Cloud Day 2—Understanding Your Options in Platform as a Service Databases

by Dec 9, 2020

If you have spent any time reading marketing material from cloud vendors, you will know that there is a big push to move your workloads to platform as a service offerings in the public cloud. There are a number of reasons for this—the biggest, from the cloud providers perspective is that those workloads are stickier—it’s much harder to move on from cloud vendor’s PaaS service, because they each have nuances. 
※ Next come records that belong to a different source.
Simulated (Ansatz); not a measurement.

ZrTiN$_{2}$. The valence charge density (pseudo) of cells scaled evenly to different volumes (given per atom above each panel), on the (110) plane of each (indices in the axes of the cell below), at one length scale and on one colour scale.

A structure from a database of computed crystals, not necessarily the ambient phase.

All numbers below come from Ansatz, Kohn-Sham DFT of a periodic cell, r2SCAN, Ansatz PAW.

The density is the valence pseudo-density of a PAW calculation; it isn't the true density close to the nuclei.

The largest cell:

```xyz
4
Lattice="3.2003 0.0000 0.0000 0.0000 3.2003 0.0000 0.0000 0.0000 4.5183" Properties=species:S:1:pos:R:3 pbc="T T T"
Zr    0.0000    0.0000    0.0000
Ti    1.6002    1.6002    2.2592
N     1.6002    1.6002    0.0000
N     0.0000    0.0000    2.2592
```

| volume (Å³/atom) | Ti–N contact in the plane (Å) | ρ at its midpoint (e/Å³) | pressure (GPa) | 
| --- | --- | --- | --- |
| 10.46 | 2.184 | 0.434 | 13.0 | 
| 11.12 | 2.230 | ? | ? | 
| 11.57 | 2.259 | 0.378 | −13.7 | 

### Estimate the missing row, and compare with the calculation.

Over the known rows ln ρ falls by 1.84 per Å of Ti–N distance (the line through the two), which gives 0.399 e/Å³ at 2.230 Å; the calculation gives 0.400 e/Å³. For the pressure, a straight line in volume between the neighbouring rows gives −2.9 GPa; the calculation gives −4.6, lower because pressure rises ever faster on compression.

In some cases, it can be physically challenging to move your data out of a PaaS service, and beyond that the PaaS services can have features that may be difficult to recreate in your on-premises environment. While each of the platform as a service database offerings are different they all include automated, system managed backups, built-in high availability (but not disaster recovery), and monitoring. You should note all of the below services offer both public and private IP endpoints—the private endpoints will require some additional network configuration. 

Amazon RDS for SQL Server

Amazon RDS is probably the most straightforward platform as a service database offering. It is most similar to SQL Server on-premise, or in Azure, Managed Instance. You can backup and restore databases to and from the service, and you can restore databases back to on-premises from the service. You also get to select your version of SQL Server—anything from 2012 al the way to 2019. There are some limitations around distributed transactions, but you will find that across nearly all PaaS SQL Server offerings.  There are a number of features that aren’t supported—the most commonly used being replication, but also resource governor and log shipping.  You can also use your Active Directory for authentication, after you have created a trust between your AD with the AWS AD service. RDS has a limitation of 16 TB for the total for of all of the databases on your instance. 

Azure SQL 

Both Azure SQL Database and Managed Instance fall under the same umbrella, and while they are different services, they share a lot of common features. Both services include General Purpose and Business Critical tiers, which feature different methods of providing high availability and different storage. Business Critical uses local flash storage and has multiple online replicas, while General Purpose uses networked storage, and relies on the underlying storage in Azure to provide high availability. In both services, you can bring on-premises licenses to reduce your overall costs. Both services support Azure Active Directory (AAD) authentication as well as SQL authentication. You may need to change the way your application connects to the database as AAD has a different security model than on-premises Active Directory.

Azure SQL Database

This is the original database platform as a service offering, which started out with the name SQL Azure in 2010. The service has come a long way from there (the original service had a data limitation of 1 GB). Azure SQL Database is generally designed around a single database, but it does have an elastic pool option that allows you to share common resources across a group of databases, which can reduce costs for an application with multiple databases. Azure SQL is always running the latest version of the SQL Server engine, but you can control database compatibility level to ensure your databases perform in a consistent fashion. There are several differences from on-premises SQL Server to Azure SQL Server, but the biggest one is that you cannot perform cross database queries using four-part names (e.g. select * from database2.dbo.customers). Another limitation is that data can only be migrated into the service using bacpac files, which can be very time consuming for larger datasets.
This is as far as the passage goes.